DETROIT — General Motors shareholders might not ask many hard questions as they gather today in Detroit for their annual meeting, but that won’t erase the nagging question that persists throughout this combative election year: How much might U.S. taxpayers lose on their investment in the nation’s largest automaker?
Despite some blockbuster earnings of late, the stock has been stuck at low levels compared with its issue price of $33 on Nov. 18, 2010.
The U.S. Treasury, GM’s largest shareholder with a 32 percent stake, won’t have a high-ranking representative at the meeting, according to a source familiar with the matter.
Despite posting a $7.6 billion profit in 2011 and another $1 billion in this year’s first quarter, GM stock is trading between $21 and $22. That’s about one-third below its initial public offering price, and less than half the approximate $53 price at which the government would break even on the $49.5 billion invested prior to GM’s 2009 bankruptcy restructuring.

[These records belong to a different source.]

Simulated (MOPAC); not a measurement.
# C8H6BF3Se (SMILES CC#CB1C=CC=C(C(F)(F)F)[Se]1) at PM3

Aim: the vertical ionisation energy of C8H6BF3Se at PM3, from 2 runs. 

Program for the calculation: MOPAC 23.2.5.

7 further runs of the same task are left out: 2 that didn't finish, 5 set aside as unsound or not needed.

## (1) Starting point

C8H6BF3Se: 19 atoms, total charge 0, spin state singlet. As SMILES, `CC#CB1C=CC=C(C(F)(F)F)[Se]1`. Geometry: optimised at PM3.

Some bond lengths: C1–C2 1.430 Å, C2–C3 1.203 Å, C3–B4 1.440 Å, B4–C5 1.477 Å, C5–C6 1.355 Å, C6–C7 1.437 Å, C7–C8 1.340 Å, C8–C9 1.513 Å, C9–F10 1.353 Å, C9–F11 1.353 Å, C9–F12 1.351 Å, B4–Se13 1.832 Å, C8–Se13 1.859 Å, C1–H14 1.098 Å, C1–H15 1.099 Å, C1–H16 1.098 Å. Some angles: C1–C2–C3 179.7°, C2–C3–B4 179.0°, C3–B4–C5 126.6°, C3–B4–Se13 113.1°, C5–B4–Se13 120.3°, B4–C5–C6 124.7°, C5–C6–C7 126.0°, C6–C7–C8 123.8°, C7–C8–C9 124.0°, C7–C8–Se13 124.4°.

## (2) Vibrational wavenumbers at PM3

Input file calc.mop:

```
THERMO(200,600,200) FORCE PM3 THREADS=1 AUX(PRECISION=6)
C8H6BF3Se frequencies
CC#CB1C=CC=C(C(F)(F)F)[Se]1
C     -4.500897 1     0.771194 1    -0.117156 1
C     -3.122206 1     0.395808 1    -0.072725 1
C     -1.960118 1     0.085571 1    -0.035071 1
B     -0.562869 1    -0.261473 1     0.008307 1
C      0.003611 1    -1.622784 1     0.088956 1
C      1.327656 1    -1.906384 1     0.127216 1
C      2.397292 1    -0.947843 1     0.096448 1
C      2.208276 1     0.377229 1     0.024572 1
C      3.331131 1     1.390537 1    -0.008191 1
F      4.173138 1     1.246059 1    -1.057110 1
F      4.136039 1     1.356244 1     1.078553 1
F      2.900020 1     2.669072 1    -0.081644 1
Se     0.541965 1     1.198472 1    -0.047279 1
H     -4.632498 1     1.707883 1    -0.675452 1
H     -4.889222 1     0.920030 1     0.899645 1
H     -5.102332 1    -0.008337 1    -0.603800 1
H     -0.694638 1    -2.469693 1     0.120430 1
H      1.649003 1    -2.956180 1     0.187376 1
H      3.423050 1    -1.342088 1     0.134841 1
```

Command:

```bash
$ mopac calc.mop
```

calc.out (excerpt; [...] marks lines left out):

Republican presidential candidate Mitt Romney said last week that he would sell the government’s remaining 500 million shares immediately if he is elected.
President Barack Obama’s campaign officials have said selling anytime soon would further depress the price and maximize taxpayers’ loss.
“For GM investors, the question is: Regardless of who wins the election, when will the government get out?” Morningstar analyst David Whiston said.
Meanwhile, GM is still formulating a plan to turn around its European business. It is considering closing one or two plants, but in Germany, where no automaker has closed an assembly plant since World War II, union contracts prohibit GM’s Opel unit from doing so before the end of 2014.
“In our view, the factor that’s kept investors out of the stock is Europe,” with investors concerned about “how bad it could get,” wrote Jefferies & Co. analyst Peter Nesvold in a research report.